YES! Airboy is back in comics for the third time in 75 years and it is the book that we fans longed for.
Even better, the guy who wrote the entire 50-issue 1980s run for Eclipse Comics, Chuck Dixon, has returned and picked up exactly where he left off in 1989. And while I don’t agree with Dixon’s politics at all, I love his work on Airboy.
In the last series’ 50th and final issue, Airboy and swamp creature The Heap were seemingly blown up by a nuclear bomb used to destroy the villainous Misery.
The 1980s book was a relaunch of the popular Airboy series from Hillman Comics in the 1940s and 1950s. Unlike his father, the original Airboy, this new version was a young punk with no taste for his dad’s weird adventures.
I remember being so bummed at issue No. 50, because Airboy had become one of my favorite books. Even the last panel teaser for a new book called Aviator X didn’t help, especially since that book never came out.
The first time I saw an Airboy comic, just the cover really, I was a young boy rooting through my brother’s comic collection from the 1940s.
The cover was a beauty, but really? I mean, a 16-year-old kid flying a plane that flaps its wings like a bird? The story has got to suck!
I finally did get to read some of the original Airboy books years later and was surprised at how good they were. The characters (mostly) seemed realistic and spoke to me.

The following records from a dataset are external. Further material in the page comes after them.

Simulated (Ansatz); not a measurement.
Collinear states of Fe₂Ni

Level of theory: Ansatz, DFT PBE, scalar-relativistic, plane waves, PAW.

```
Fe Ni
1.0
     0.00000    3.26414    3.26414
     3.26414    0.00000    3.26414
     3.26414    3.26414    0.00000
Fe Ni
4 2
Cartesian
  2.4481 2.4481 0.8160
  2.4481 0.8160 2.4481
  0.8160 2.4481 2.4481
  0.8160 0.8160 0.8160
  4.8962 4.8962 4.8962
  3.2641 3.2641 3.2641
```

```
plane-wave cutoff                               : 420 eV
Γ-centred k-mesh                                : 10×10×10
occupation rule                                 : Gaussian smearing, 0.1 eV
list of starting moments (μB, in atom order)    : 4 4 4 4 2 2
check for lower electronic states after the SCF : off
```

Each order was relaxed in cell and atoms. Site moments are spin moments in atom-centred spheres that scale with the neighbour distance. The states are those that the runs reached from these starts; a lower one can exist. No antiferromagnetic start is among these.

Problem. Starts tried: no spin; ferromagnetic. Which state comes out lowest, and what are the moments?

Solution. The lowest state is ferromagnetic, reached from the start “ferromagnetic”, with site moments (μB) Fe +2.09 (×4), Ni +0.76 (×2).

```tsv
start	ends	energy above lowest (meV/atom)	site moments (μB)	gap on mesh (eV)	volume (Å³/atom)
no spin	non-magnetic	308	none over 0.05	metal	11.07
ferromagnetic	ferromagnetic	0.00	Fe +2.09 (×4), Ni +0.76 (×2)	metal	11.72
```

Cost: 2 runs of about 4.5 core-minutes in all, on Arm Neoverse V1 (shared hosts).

Fast forward three decades to 1986 and I found myself at my local comic shop in Philadelphia staring at the first issue of a new version of Airboy and I had the same reaction I did as a kid – c’mon, how can this be good?
I read it, then read it again, then again and again. I read every issue that the wonderful Eclipse Comics put out, including the many guest appearances.
And was it good? Better than good, it was incredible. Every issue was better than the last.
Dixon, in some of his earliest work, carefully constructed a world where the young Airboy, Davy, learns the secrets his father has kept for decades and why he gave up adventuring. Dixon, who went on to a long career at DC and Marvel, slowly reintroduced all the old Airboy characters, such as Sky Wolf, Iron Angel, and his dad’s girlfriend, Valkyrie, who was in suspended animation.
It did get a little kinky when the reanimated Valkyrie and the new Airboy started a romantic relationship, but we’ll let that go.
The newest issue, 51, takes places just days or weeks after 1989’s issue 50 with Airboy escaping the dimension ruled by the enigmatic Misery. The Heap escapes as well, and has a nine-page backup story, but the two heroes do not meet.
The writing is solid, but the art by Brian McKee cannot keep up. It’s okay, but pales in comparison with the work of former Airboy artists like Tim Truman, Stan Woch and Ron Randall. Yeah, yeah, those guys are hard acts to follow, but McKee needs to work on his faces, which just look strange.
That being said, I will continue to buy any and every issue that comes out.
There was actually another Airboy series a few years ago from Image that really doesn’t count. It was more of a confessional series by writer James Robinson about his adventures with drugs and sex, loosely based on an assignment to bring Airboy back. Airboy appears in it, but it’s weird and very sexually explicit.
And, back in the nineties, Image also announced there would be a revival of Airboy. But the character would be a man, not a boy, and he would drive a motorcycle, not a plane. Thankfully, that series was never produced.
It took 30 years, but Dixon has finally given fans a sequel to that infamous final issue, courtesy of It’s Alive publications. And there will soon be an issue 52. Beyond that is iffy, but I really hope the series continues.
Issue 51 started out as a wildly successful Indiegogo campaign last year, which earned about $24,000, pretty good for a single issue. A limited number of books will be available at your local comic shop, so grab a copy if you see it.